The Content REST API

One of Corpora's affordances is a dynamically generated REST API for your corpus. At this time, the API is read-only.

Once content types have been created within a corpus' "Content Type Manager," and once instances of content exist for a given content type, that content type has its own API allowing third-party apps to query for content hosted within Corpora. There are two endpoints for any given content type--the "List" and "Detail" endpoints.
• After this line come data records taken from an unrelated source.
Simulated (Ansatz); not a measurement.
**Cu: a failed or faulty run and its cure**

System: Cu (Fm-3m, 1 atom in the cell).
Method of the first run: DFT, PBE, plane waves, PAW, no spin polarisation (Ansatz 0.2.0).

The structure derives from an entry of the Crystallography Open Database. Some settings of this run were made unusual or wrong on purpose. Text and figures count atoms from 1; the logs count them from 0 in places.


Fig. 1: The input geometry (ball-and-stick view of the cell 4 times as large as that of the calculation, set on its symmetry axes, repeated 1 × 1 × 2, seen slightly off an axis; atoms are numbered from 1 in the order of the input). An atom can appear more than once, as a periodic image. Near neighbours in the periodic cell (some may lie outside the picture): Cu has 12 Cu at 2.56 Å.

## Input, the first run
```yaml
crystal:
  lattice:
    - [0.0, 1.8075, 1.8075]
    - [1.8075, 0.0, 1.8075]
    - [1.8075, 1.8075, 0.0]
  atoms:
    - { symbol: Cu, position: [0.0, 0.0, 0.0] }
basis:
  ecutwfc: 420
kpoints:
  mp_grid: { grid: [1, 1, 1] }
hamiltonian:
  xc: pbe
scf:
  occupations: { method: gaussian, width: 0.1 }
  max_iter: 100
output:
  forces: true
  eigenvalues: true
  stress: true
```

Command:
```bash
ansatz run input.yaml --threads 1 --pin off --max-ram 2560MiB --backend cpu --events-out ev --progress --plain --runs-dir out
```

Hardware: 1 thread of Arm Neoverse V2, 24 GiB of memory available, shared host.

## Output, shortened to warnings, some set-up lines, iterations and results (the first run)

If upon creating your corpus you chose the "Open Access" option, there is no authentication needed to access either of these endpoints. If you chose not to make your corpus open access, however, two things must be true before you can access these endpoints:

  1. You must provide the authentication token of a Corpora user within a header for each request. The header's name must be "Authentication" and the value for that header must be "Token [ the authentication token ]"
  2. You must be querying the endpoint from a valid IP address specified in the user profile associated with that authentication token. To add/manage valid IP addresses, simply login to Corpora and click the "My Account" button on the upper-right.

The List Endpoint

Content can be listed or queried for en-masse via the List endpoint, which can be accessed at the following URL:

https://[ your.corpora.domain ]/api/corpus/[ corpus ID ]/[ content type name ]/

Your corpus ID can be determined by visiting your corpus' main page. For instance, if you created a corpus called "My Corpus," you would click on your corpus' name ("My Corpus") on the main landing page at https://[ your.corpora.domain ]. Once you're on your corpus' main page, you'll note that the URL looks something like this:

https://[ your.corpora.domain ]/corpus/5f60bf2cc879ea00329af449/

Your corpus' ID is located between the last two slashes of the URL (in the above example, the ID for the corpus is 5f60bf2cc879ea00329af449).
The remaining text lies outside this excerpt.